2. Higher productivity and efficiency.
Routines allow you to have a fair bit of expectation about how your day will go, even amidst the quarantine period. This helps your brain gear up and get tasks done more effectively and efficiently.
For instance, if you’ve set your work schedule from 6 AM to 3 PM, then your mind is conditioned to finish the day’s tasks within that time period. Having a deadline, even a flexible one, provides you with urgency as opposed to none at all.
3. Increased focus.
Prolonged periods of isolation can play tricks on your mind. They can make you distracted and listless. Some may find it difficult to focus on tasks as their minds wander or get eaten up by worries and anxieties.
Routines are an antidote to such in a way. They take all the guesswork out of what to do next and thus allows your mind to focus on the task at hand.
4. Improved self-discipline.
One of the hardest things about having no one to boss you around is, well, having no one to boss you around. Don’t get me wrong, you should have the final say over your own life, but even that can be harmful if you lack self-discipline.
Following a routine helps instill such because you learn to prioritize it over what you feel like doing at some point. With the right schedule, you’ll be more motivated to refrain from checking social media when you should be working, as well as vice versa.
5. Greater self-awareness.
Building your own schedule can help you discover many things about yourself. Perhaps you might discover that you find it easier to exercise in the mornings. It might even be the opposite. What if you get your best ideas close to midnight, when there’s no one around to bother you?
Either way, such information is always useful, especially if you’re still figuring out how to reach your fitness and career goals, among other things.
6. Efficient time management.
Setting time limits for certain activities not only ensures that you’ll be able to get the day’s tasks done. It also prevents you from unconsciously spending too much time on such.

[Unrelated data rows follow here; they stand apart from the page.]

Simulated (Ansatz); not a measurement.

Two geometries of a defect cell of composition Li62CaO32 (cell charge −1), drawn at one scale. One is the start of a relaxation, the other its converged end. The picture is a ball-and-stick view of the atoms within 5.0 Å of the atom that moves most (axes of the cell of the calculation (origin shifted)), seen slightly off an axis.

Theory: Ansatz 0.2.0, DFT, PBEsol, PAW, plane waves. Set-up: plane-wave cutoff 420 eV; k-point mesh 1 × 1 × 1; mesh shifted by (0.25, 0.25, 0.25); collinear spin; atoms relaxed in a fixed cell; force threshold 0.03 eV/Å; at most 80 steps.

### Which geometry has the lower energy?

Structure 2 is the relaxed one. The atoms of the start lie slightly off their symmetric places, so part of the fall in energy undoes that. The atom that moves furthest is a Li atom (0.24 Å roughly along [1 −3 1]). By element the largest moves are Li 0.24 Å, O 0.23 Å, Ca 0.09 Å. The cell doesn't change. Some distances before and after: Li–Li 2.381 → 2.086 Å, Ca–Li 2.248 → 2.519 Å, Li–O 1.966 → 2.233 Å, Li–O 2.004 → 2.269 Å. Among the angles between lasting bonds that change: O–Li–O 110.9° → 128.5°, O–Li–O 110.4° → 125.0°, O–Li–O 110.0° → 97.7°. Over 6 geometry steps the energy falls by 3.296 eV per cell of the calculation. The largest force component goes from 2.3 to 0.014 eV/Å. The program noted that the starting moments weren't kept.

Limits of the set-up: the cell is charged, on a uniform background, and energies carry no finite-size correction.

Want an example? If you work an eight-hour shift on weekdays and follow a 10 or 11 PM bedtime, you’ll be much less likely to binge watch Netflix.
7. Easier transition to post-ECQ times.
Like a muscle, your mind can atrophy if you don’t use or challenge it enough. Staying on top of a daily routine prevents that and prepares you for transitioning into the world post-ECQ.
If you work from home, for example, it won’t be as difficult for you to go back to a full workload. Having done more or less the same tasks during the quarantine, your brain won’t have to relearn key skills or struggle to make similar decisions.
Lastly, don’t get discouraged if you find it hard to stick to a schedule at first. Setting aside enough time for work, rest, and recreation is important, but there’s no one-size-fits-all routine. Figuring out what works for you could take time and a bit of tweaking, but if you keep at it, you may find that you’ll survive quarantine with less stress and worries as opposed to just winging it.